After Class Activities

Our program allows you plenty of time to discover your new country, culture, traditions, and everyday life after your class is over. Cusco was designed in the form of a puma with the legendary 15th century fortress of Sacsayhuaman as the head, the confluence of the Huatanay and Tullumayo rivers was canalized and straightened to form the tail.

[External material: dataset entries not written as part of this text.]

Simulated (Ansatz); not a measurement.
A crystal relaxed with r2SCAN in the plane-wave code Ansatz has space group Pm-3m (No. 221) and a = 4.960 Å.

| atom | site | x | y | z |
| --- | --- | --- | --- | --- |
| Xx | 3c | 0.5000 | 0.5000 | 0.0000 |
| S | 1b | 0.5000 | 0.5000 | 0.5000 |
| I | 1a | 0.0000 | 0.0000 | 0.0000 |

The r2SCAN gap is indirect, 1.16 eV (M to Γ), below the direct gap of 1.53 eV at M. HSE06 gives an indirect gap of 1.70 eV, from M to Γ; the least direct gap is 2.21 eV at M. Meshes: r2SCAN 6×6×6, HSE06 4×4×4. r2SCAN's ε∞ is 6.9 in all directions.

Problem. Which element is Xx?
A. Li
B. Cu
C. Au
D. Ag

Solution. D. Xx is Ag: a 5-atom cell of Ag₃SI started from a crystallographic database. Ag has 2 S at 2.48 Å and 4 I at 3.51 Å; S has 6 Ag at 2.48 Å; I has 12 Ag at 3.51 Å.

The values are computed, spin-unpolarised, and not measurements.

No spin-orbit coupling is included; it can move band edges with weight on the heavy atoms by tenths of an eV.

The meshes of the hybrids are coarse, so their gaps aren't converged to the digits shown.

The hearth of the city and the puma, was the "Huacaypata" which was the main square of Inca Cusco. It was located in the same place as the modern city square but twice the size. A gravel covered area, surrounded by the palaces of past Inca kings was the site of important ceremonies in the Inca calendar. Get yourself started for a trip to Cusco with the links below:

Top Highlights: See What Cusco is Famous For

Macchu Picchu

The ancient ruins of Machu Picchu can be found 80 km northwest of Cusco, in the Cordillera de Vilcabamba of the Andes Mountains. It is situated above the Urubamba River valley in a narrow spot between two peaks: Machu Picchu or “Old Peak” and Wayna Picchu or “New Peak”. It was built by the Inca empire, however it was not discovered until 1911 by professor Hiram Bingham of Yale University. The ruins were never found by the Spanish and so remained intact for hundreds of years. It was officially designated an UNESCO World Heritage site in 1983. Excavations of the site in the early 20th century, showed fortified buildings, signal towers as well as small homes, although how extensively it was used is uncertain. The architecture of the ruins suggest that the structures were carefully planned and built. The famous Intihuatana or carved ritual stone is arranged to point directly at the sun during the winter solstice, another indication at how advanced the Incas were.

For all students taking a Spanish course in Cusco, Machu Picchu is a highly recommended site to visit. It is a great opportunity to follow the steps of the Inca Trail to the ruins of Machu Picchu. The best way to do this, is by booking a tour with one of the school s tour operators. They will also provide all the walking, camping equipment you will need for the climb, including sleeping bags which are important as the weather can change very quickly. The bus ride to the bottom of the trail takes about 2 to 3 hours and you have several tour options to choose from, which vary from 1 to 5 days. Please ask the school for further details. Note: The Inca Trail is closed in February.

The Sacred Valley of the Incas

The Urubamba Valley is also known as the Sacred Valley of the Incas. It is a long narrow valley in the Andes of Peru near Cusco and Machu Picchu. The valley is situated in between Calca and Lamay, Pisac and Ollantaytambo and was formed by the Urubamba River, which is fed by adjoining small rivers. The Incas chose the valley because of its agricultural wealth and temperate climate. Terraces seen in the valley were once a point of maize production.The best time to visit is in the spring or fall. The rainy season, from October to March makes tours and accommodations slightly cheaper, but cooler weather can be a factor.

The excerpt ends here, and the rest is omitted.